There are some, among them a certain troll who likes to hijack my blog’s comments for his small-minded rants, who are of the opinion that journalists must be accredited and licensed in order to hold that “lofty” title. I disagree wholeheartedly; had that sort of constraint been in place 250 years ago, individuals such as Patrick Henry would have been proscribed from publishing their treatises against the King of England, and we might still be no more than ragtag pommy colonies.
Apologies in advance to any Brits offended by the preceding paragraph. I was just being cheeky.
No, the tradition of the citizen-journalist is at the very bedrock of rights the founding fathers held most dear. Troll-boy’s protestations to the contrary, the reporting of news and spouting of opinion by mere commoners is of vital importance to the health of a republic.

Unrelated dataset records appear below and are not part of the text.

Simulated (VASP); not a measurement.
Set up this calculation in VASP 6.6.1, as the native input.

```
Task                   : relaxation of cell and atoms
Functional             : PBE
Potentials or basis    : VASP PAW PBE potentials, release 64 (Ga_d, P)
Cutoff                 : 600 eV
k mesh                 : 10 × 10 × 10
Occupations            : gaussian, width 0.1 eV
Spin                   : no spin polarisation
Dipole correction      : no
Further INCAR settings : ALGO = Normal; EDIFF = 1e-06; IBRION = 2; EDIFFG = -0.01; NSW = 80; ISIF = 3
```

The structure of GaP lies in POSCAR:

And now a federal judge agrees.
Boston lawyer Simon Glik was arrested on October 1, 2007 when he used his cell phone to record officers making a drug arrest, and later sued the city and the officers for violating his rights. After the officers tried to having the lawsuit dismissed on the basis of qualified immunity, a Federal Appeals Court denied the motion last week and ruled that filming and photographing police is in fact protected by the First Amendment. They also note that the rights extend not just to professional news gatherers, but ordinary citizens as well:
“[…] changes in technology and society have made the lines between private citizen and journalist exceedingly difficult to draw. The proliferation of electronic devices with video-recording capability means that many of our images of current events come from bystanders with a ready cell phone or digital camera rather than a traditional film crew, and news stories are now just as likely to be broken by a blogger at her computer as a reporter at a major newspaper. Such developments make clear why the news-gathering protections of the First Amendment cannot turn on professional credentials or status”.
How big is this news? Beyond big.
As I reported well over a year ago, it is a felony crime in the
State of Maryland People’s Republic of Maryland to take video of the Maryland State Police Schutzstaffel in the course of executing their duties (such as shooting pet dogs, for example). Or, should I say, it was.
Now that we can confidently record the jackbooted jagoffs in action, I’m willing to bet that their behavior toward we mere commoners might just be a little less strident. We can only hope.